Professional Development and Instruction Overview
     The intervention was implemented over an eight-week period.  Prior to the intervention, the teachers were randomly assigned by the researcher to the picture book group and the control group.  Mrs. Rangel’s five classes at Washington Middle School made up the treatment group.  Mrs. Dilworth’s two classes at Gompers Elementary School comprised the control group.  During the research intervention, both groups studied the same content material on immigration, drawn from the sixth grade Alabama Course of Study. 
     The teacher in the treatment group received professional development on using social studies content picture books as an instructional tool.  A National Board Certified teacher conducted the training.  The training consisted of strategies and materials on using historical fiction and non-fiction picture books as an instructional tool for adolescent students.  Objectives from the Alabama Sixth Grade Social Studies Course of Study were identified and literature that met the objectives for Immigration was chosen.
     One week after the administration of the social studies pretest, instruction of the unit objectives began for both the treatment and control group.  Students in the control group were instructed using the state adopted textbook.  The teacher used the textbook as the main source of instruction during the unit of study.  Instructional strategies consisted of reading the text orally and silently, defining vocabulary, completing worksheets, role playing, and answering questions at the end of each section. 
     The treatment group was instructed using picture books.  Instruction for the treatment group involved picture books as the main source of instruction.  Instructional strategies consisted of reading the picture books orally and silently.  Various pictures from each book were shown on transparencies, providing an opportunity for students to look more closely at the pictures and engage in grand conversations (Peterson & Eeds, 1991).  After reading picture books, students participated in character analysis by drawing stick figures and writing the characters thoughts, feelings, strengths, weaknesses, and perspectives.  Comprehension strategy, 3-2-1, (3 important facts, 2 interesting details, and 1 possible test question), developed by Zygouris-Coe, Wiggins, & Smith (2004), was utilized.  Students summarized the picture books using the GIST strategy (Frey, Fisher & Hernandez, 2003), where participants summarized picture book using exactly 20 words.
Findings
Pre-Test Means by Group
     An independent sample t-test was run to determine whether there was a significant statistical difference between the mean scores of the treatment group and the control group.  Data analysis yielded no statistical significance between the mean scores of the treatment group (48.86) and the control group (51.97), t (133) = -.886, p > 0.05.  These results show that before the intervention, there were no gaps in performance between the control and treatment groups.  Mean results are presented in Table 1.

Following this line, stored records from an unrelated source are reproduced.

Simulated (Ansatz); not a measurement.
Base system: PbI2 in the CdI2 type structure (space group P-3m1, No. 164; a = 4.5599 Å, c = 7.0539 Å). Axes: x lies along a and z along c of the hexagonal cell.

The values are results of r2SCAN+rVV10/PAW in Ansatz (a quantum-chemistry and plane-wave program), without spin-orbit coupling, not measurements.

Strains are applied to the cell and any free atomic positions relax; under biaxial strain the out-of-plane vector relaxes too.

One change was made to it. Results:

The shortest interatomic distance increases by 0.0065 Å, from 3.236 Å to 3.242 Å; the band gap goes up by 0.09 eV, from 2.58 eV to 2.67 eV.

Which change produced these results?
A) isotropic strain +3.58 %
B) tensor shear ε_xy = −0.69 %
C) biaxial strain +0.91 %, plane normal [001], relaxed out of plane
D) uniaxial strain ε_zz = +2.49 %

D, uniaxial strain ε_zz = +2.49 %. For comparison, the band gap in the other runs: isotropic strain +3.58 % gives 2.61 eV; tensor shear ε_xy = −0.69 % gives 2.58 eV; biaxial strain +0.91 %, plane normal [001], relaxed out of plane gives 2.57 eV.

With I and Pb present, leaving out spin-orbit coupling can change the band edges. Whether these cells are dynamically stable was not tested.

Table 1. Social Studies Pretest Means by Group
 
Group N Pretest Mean Std. Deviation Std. Error Mean
Treatment 97 48.86 18.63 1.89
         
Control 38 51.97 17.53 2.84
N=135
t(133) = -.866, p = .377


Achievement by Group
     An independent sample t-test comparing group mean scores yielded t (133) = 8.129, p < 0.05.  Table 2 indicates the mean performance on the posttest for the treatment group (M = 91.36, SD=10.51) was higher than the mean performance for the control group (M=73.78, SD= 17.53).  The control group yielded a 21.87% increase while the treatment group yielded a 42.50% increase.  There is significant statistical evidence supporting the use of picture books when teaching adolescent students social studies.  Mean results are presented in Table 2.

Table 2. Social Studies Posttest Means by Group
 
Group N Posttest Mean Std. Deviation Std. Error Mean
Treatment 97 91.36 10.51 1.06
         
Control 38 73.78 13.09 2.12
N=135
t(133) = -8.129, p = <0.05

Retention by Group
     Three weeks after the completion of the Immigration Unit, both the control and treatment group were given a retention test.  An independent sample t-test of retention test means yielded t (133) = -.036, p = .972.  The mean retention score among students in the control group was 79.47 (S.D = 8.21).  The mean retention score among students in the treatment group was 79.38 (S.D. =15.07).   There was no statistical significance between the mean retention score of the control group and the mean retention score of the treatment group. Mean results are presented in Table 3.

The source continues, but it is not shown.